2. In December 1979 one Curl decided to go on a holiday for two or three weeks. Before leaving on his holiday Curl asked the applicant, a neighbour and acquaintance, to keep an eye on his (Curl's) house while he was away. Curl kept a concealed key to his house and he told the applicant where it was in case he needed to enter. (at p340)
3. Whilst Curl was away his two sons, James and Andrew, who normally lived with Curl, stayed elsewhere. However, on 28 December 1979 the two boys had occasion to visit Curl's house. There they say a truck parked in the driveway and the applicant and one McFarlane were present. The applicant told the boys he was looking after the house for Curl and he was going to fix a broken window or windows. The boys then went for a swim and returned to find the applicant and McFarlane inside the house. The two men left shortly afterwards and nothing appeared to be missing from the house. (at p340)
4. The next morning Curl's sons once again visited Curl's house and found many goods missing. They notified the police and the applicant and McFarlane were detained and charged with entering Curl's house as trespassers with intent to steal. (at p340)
5. Curl returned from his holiday in early January 1980 and learned of the removal of the goods and that the applicant had been charged in respect of their removal. On 16 January 1980 Curl left his house for most of the day with the stolen items still missing and returned home in the evening to find that all the property had been returned except a lounge suite which was in the hands of the police. A few days later the applicant telephoned Curl and told him that he had returned the goods. (at p340)
6. In an unsworn statement from the dock the applicant admitted taking the goods but said that he had removed them for their protection. (at p340)
7. Curl gave evidence in chief that the applicant had his authority to enter his house but had no express authority to remove goods, though he conceded in cross-examination that the applicant would have had his authority to remove goods had that been necessary for their preservation. He also said in cross-examination that his authority to the applicant "was just an open-asking for him to look after the place". (at p340)
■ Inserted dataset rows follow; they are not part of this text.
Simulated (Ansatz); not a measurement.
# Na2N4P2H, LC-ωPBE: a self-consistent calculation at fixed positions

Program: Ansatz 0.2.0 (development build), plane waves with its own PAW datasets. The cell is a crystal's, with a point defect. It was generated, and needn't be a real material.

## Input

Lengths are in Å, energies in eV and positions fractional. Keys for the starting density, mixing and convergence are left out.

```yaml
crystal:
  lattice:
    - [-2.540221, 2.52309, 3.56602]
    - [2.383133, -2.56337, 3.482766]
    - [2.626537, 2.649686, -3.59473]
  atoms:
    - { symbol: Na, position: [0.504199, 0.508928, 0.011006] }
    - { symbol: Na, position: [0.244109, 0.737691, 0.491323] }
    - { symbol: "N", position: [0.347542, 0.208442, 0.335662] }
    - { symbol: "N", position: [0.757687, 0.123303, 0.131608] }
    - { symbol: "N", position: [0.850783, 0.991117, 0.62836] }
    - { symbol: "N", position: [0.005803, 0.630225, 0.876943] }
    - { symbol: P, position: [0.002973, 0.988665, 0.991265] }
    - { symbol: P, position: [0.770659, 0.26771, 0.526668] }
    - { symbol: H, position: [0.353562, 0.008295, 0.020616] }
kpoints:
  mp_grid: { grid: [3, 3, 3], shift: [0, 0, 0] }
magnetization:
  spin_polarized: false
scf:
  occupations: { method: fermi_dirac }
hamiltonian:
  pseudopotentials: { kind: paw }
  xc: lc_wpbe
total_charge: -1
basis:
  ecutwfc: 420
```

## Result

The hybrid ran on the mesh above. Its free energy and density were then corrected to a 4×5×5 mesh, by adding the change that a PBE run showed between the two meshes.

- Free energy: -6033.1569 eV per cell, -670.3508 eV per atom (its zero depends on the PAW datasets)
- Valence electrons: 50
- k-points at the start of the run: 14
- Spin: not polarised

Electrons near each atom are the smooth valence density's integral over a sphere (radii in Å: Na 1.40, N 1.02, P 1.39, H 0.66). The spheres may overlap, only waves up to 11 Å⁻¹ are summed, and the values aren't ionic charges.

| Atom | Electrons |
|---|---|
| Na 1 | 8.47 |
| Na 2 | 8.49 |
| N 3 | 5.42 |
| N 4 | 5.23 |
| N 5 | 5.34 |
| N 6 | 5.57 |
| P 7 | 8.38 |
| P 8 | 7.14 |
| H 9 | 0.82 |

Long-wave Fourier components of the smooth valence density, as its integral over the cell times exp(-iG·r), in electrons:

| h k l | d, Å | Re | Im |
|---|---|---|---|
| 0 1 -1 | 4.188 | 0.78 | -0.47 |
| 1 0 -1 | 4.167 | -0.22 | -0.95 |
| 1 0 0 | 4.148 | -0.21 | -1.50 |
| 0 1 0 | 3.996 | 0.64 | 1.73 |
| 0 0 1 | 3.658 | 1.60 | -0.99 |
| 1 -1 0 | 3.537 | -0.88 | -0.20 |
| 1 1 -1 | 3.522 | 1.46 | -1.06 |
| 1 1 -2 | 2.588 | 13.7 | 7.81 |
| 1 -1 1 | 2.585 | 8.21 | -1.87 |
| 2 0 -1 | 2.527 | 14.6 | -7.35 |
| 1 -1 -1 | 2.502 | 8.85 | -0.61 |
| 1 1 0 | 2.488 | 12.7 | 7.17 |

8. The jury could not agree in respect of McFarlane and he was acquitted. The applicant was convicted of burglary under s. 76(1)(a). Clearly this involved a rejection of the applicant's explanation of his removal of the goods. The jury must have been satisfied that the applicant had an intent to steal when he entered the house. As to the second element in s. 76, entry as a trespasser, the trial judge directed the jury in these terms:
"However, if you were satisfied beyond reasonable doubt that Barker entered the building... with the intention of stealing items of furniture therein - that is with a purpose which was alien to the authority which had been given to him by Curl senior to enter the building - then I direct you, as a matter of law, that he entered as a trespasser. In other words, the authority of licence given by Curl senior to Barker was one to guard, not to steal from the building." (at p341)
9. The Court of Criminal Appeal in Victoria by majority (Anderson and Tadgell JJ., Starke J. dissenting) refused leave to appeal. The applicant now seeks special leave to appeal to this Court. (at p341)
10. Section 76 of the Crimes Act provides:
- "(1)
- A person is guilty of burglary if he enters any building or part of a building as a trespasser with intent -
- (a)
- to steal anything in the building or part in question; or
- (b)
- to commit an offence -
- (i)
- involving an assault to a person in the building or part in question; or
- (ii)
- involving any damage to the building or to property in the building or part in question -
- which is punishable with imprisonment for a term of five years or more.
- ...
- (3)
- A person guilty of burglary is guilty of a felony and liable to imprisonment for a term not exceeding fourteen years." (at p341)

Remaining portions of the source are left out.